Judgment:
1. The plaintiff in O. S. No. 276 of 1985 on the file of the Sub-Court, Palghat is the appellant.
2. The defendant availed of a loan from the State Bank of India, Agricultural Development branch at Palghat for agricultural purposes. On his failure to repay the amount, the bank filed a suit against him as O.S. No. 15 of 1981 before the Sub-Court, Palghat for realisation of the amount. That suit was decreed. Pursuant to the decree revenue recovery proceedings were initiated against the defendant. Notice was issued to him. The defendant applied for payment of the amount in instalments and accordingly, he was allowed to discharge his liability under the decree in 12 instalments at the rate of Rs. 6,000/-. Even after the said order, defendant failed to comply with the order which resulted in the revival of revenue recovery proceedings against the defendant. Again on the request of the defendant, he was permitted to remit the amount due for six instalments as a condition for deferring revenue recovery proceedings. While so, the defendant approached the plaintiff herein and requested him to remit the amount for six instalments and the plaintiff agreed to make the payments due for the six instalments on the distinct agreement that the defendant would repay the amount to the plaintiff soon after the payment of the sixth instalment with reasonable interest on demand. On the basis of the agreement the plaintiff paid to the concerned Village Officer an amount of Rs. 18,000.50 on 30-7-1982 and Rs. 6,000/- each on 20-10-1982, 20-11-1982 and 20-12-1982. Thus altogether, the plaintiff paid Rs. 36,000.50 for and on behalf of the defendant and obtained receipts from the Village Officer, Muthalamada produced as Exts. A1 to A3. Receipt for Rs. 6,000/- paid on 20-10-1982 was, however, lost and was thus not produced. On payment of the entire amount of Rs. 36,000.50, the plaintiff demanded repayment with 12% interest per annum. The defendant failed to repay the amount which led to the filing of the suit.
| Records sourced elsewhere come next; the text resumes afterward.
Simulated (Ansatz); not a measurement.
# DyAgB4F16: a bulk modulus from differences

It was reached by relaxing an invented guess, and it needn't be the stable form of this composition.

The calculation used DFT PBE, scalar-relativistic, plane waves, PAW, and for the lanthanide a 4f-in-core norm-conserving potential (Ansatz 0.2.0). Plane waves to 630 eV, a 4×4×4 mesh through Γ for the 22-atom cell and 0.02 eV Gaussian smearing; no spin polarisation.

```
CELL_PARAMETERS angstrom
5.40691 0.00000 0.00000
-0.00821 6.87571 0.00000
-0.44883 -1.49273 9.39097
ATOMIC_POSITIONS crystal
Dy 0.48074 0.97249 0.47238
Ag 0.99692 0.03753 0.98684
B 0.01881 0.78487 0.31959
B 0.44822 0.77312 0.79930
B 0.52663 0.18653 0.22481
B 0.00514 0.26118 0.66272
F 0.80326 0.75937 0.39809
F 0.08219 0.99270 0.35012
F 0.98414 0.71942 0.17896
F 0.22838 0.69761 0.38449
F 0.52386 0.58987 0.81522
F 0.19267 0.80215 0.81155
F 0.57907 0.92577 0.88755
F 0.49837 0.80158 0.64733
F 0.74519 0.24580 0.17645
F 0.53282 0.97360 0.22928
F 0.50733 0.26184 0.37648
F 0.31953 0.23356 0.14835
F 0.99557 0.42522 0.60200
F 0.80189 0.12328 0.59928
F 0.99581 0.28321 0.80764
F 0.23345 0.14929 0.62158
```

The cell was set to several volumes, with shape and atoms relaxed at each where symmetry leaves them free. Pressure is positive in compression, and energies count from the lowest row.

3. Defendant filed a written statement denying all the material allegations in the plaint. The defendant specifically denied the agreement set up in the plaint regarding repayment of the amount. Further, the defendant raised the contention that the suit is barred by limitation. It was also contended that the payments alleged to have been made by the plaintiff was made by utilising the funds supplied by him and that the plaintiff was not having sufficient funds to make the payments alleged in the plaint.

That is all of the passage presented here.